Sunday, January 6, 2008

Attendance Tracking

I was just reading John's thinking about trends in Pby WNY and across the country and thinking about his interest in tracking attendance at meetings of every sort -- presbytery, council, committee, etc. It seems like we ought to be able to craft some sort of electronic way to track people. Online signing in, swipe cards, text messaging, twitter, something that takes advantage of our ability to instantly communicate and feed into some kind of data sorting mechanism. It would require someoneto look at and interpret the data, but it should not be that hard to collect.
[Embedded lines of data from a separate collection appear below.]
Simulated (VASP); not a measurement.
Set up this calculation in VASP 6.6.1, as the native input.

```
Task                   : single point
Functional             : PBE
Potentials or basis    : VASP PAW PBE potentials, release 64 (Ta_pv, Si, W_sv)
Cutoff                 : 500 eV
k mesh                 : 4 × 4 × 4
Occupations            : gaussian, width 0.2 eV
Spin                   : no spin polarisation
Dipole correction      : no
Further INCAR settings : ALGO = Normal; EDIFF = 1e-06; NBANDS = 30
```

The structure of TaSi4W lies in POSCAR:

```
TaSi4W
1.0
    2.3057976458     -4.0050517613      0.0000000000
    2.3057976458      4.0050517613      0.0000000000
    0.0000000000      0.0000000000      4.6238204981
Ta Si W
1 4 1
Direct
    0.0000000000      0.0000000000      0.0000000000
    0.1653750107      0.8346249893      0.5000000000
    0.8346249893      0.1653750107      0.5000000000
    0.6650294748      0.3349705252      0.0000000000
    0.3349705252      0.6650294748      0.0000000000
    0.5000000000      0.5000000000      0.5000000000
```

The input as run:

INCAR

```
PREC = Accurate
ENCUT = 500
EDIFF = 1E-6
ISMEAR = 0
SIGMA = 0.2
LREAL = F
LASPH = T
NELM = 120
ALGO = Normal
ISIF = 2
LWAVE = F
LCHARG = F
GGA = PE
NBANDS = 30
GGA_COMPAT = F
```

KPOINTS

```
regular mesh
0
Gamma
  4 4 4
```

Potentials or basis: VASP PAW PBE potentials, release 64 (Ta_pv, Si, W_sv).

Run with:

On another note, something I have given a bit of thought to as we think about a report to the presbytery on meeting our mission goals and priorities, is that we need to do another round of listening sessions. Whether people felt listened to or not, the listening sessions have been talked about since they happened and they were a way that we got in the door and heard something from most of the congregations in the presbytery. We could ask questions that were far more open ended with a few that were yes or no and/or multiple choice. We could gather quantitative and qualitative information to then use as a way to mark progress toward goals and priorities.

Cathy

3 comments:

John said...

I am keen on tracking attendance because I think we as an organization are still over-extended, or unfocussed whichever term is less offensive. I believe that people not showing up is not a sign of their lack of committment, but an indication of our institutional intransigence - we refuse to do things differently, to consider something besides "gathering together" as sacralizing behavior.

John said...

I'm not crazy about meeting on MLK Day myself, but it was a try at something that looked doable at the time. I am certainly open to other suggestions.

Cathy said...

I completely agree that the tracking is a good idea. I just hate doing it with paper nad pencil, especially sonce we have a lot of committees and sub committees that meet away from the nice sign insheets prepared for presbytery meetings. I also have rooms full of sign in sheets in my building at CEM and without a way to get them into electronic format, they are really not useful as a source of information.